Drum was obviously a blaxploitation film, but I do not agree with the interpretation that Hammond was just some kind of an idiot in the film. I agree though, that Warren Oates' acting was much more over-the-top compared to that of Perry King and thus much of the subtlety in the character was lost. Still, there was much more complexity in the Hammond character compared to the one-dimensional stereotypes in the two films.

There was no doubt that Hammond was a product of the system, but there was some (though perhaps not too much) basic decency in the character. He had to do things that the culture and society of the time required of him, and might even have enjoyed having black "bed wenches". However, there were also certain aspects of the system that he definitely did not like and we see his internal conflicts in many scenes. He was definitely against using violence on the slaves. In Mandingo, he felt sick when his cousin hit a slave girl, and Ellen remarked that he was the only master she knew who was bothered by that. He loved Ellen and promised to free her baby. When Mede was losing his fight with the champion, he cried out that he wanted to yield so that he would not cause Mede further harm. We see the same in Drum. As the master, he had to punish Blaise for fighting with Drum, but he flinched with every stroke as if he was the one that was hit, and cried out to stop it saying that he had counted thirty. At the end of the film, he had the chance to kill Drum but let him go.

But at the same time Hammond was part of the system. In the first film, he had gone along with his father to murder his wife and the black baby to prevent "dishonor" on the family. In this film, I doubt Hammond even believed his daughter's charges of rape but decided to punish Blaise anyway. At the end, he told Drum to run because as the master he had to kill Drum if he remained.

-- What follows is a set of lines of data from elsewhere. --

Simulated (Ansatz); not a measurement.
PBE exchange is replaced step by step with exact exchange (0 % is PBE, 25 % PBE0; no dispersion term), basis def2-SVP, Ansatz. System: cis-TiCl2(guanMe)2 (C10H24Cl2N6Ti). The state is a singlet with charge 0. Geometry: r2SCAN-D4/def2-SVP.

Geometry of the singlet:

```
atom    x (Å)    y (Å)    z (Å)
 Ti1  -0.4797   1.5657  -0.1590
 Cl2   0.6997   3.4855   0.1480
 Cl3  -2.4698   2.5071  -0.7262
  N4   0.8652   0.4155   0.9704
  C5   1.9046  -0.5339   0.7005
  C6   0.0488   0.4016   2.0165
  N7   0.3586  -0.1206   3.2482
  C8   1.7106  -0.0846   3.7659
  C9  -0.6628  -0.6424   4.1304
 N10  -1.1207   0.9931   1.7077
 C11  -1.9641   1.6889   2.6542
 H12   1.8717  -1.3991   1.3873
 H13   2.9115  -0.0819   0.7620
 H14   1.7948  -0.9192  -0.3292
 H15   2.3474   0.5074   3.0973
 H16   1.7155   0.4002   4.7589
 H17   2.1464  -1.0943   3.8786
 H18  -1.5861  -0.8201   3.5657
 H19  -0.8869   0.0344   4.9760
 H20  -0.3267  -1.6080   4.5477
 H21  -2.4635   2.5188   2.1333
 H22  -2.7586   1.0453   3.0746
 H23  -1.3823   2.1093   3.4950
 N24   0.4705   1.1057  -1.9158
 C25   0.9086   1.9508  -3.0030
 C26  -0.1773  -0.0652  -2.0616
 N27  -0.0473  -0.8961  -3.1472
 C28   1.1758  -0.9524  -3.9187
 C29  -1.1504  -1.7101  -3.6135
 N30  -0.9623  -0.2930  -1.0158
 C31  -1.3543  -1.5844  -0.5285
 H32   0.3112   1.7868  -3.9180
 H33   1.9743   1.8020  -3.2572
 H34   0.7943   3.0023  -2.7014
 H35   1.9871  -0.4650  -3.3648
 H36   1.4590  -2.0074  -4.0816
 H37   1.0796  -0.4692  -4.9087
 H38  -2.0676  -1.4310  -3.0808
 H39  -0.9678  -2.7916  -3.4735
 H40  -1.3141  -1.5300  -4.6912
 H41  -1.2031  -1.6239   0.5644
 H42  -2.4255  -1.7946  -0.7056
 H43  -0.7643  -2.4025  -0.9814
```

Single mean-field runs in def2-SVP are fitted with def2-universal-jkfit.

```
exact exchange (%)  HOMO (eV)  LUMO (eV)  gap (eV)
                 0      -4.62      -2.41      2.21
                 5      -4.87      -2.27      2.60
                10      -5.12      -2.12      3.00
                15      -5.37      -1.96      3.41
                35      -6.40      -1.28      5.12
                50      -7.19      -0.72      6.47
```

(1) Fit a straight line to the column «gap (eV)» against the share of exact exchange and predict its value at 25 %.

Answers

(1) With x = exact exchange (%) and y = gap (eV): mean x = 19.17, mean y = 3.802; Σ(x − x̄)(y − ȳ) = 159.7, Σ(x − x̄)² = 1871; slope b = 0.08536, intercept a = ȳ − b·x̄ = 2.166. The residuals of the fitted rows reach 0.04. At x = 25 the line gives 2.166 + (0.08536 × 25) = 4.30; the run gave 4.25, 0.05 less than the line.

The blacks in the film were in a way products of the system too. I read that Norton had been criticized for playing so many "Uncle Tom" roles. In this film, he in a way caused the revolt but remained "loyal" to his master and refused to let others harm his wife. When Lucretia Borgia knew of the revolt, the first thing she did was to inform her "master".

Thus Drum was undoubtedly an exploitation film and many scenes were over the top. Yet I do not think it was complete trash. From time to time, there were scenes that revealed certain depths and complexities in the characters.